"Speaking Through Pain: Feminist Testimony and Diasporic Resistance in Born in Evin" by Tania Ahmadi '17 has been published in Cinema Iranica. The essay examines "two key ways in which Born in Evin dismantles power hierarchies, state violence, and political persecution."
Born in Evin, a movie by filmmaker Maryam Zarzee, follows Zarzee's quest to understand the circumstances of her birth within the infamous Ivīn (Evin) Prison in Iran during Ayatollah Khumaynī’s regime. Ahmadi's essay "argues that Zaree’s work functions as both a personal act of testimony and a political intervention against collective amnesia, substantiated through her investigation into the deep intergenerational trauma caused by political imprisonment."
Cinema Iranica is published by The University of Toronto in collaboration with the Encyclopaedia Iranica Foundation (EIF), and is an "authoritative compendium on all aspects of film and motion-picture production in Iran." The compendium provides peer-reviewed articles by experts in Iranian studies on movies, genres, film movements, filmographies, directors, composers, stars, cinematographers, set designers, sound specialists, editors, choreographers, film studios, movie theaters, film posters, film critics, and audiences, among others.

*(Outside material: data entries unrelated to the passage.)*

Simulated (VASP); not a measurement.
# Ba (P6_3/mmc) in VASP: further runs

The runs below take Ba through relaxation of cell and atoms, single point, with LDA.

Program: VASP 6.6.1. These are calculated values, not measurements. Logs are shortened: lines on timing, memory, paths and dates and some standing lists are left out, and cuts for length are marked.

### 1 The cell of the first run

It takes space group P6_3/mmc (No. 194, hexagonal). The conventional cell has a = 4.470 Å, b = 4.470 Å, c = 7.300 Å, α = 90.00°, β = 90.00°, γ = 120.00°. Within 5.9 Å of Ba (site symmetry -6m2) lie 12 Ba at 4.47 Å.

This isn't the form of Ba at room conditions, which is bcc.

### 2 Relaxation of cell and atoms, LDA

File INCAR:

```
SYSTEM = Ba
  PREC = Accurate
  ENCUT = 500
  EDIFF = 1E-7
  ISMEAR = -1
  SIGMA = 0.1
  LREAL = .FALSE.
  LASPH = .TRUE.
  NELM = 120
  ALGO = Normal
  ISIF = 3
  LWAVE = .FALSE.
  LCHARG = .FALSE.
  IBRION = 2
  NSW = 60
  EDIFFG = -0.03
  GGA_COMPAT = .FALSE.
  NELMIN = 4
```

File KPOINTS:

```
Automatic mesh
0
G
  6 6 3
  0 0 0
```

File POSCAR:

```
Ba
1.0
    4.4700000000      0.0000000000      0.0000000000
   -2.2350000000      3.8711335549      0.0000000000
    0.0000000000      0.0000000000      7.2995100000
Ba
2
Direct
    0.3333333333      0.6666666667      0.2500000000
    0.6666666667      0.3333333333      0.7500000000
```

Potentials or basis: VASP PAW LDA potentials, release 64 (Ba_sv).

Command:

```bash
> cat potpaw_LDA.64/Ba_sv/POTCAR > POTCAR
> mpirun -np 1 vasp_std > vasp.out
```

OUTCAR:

Ahmadi is an independent film scholar, writer, and translator based in New York. She holds an MA in Film and Media Studies from Columbia University and a BA from UC Berkeley. Her writing and translations have been featured in Conversations with Kiarostami (Woodville Press, 2019), Film Comment, Jump Cut, The Spool, Projektor, Sabzian, and Peyk magazine. Her academic work includes contributions to Narrating the City (Tehran Has No Soul!) and The Handbook of Iranian Cinema (Women with Fighting Spirits). She leads the editorial team at Docunight and serves on the nominating committee and a reviewer for Non-Fiction, at The Gotham Film & Media Institute.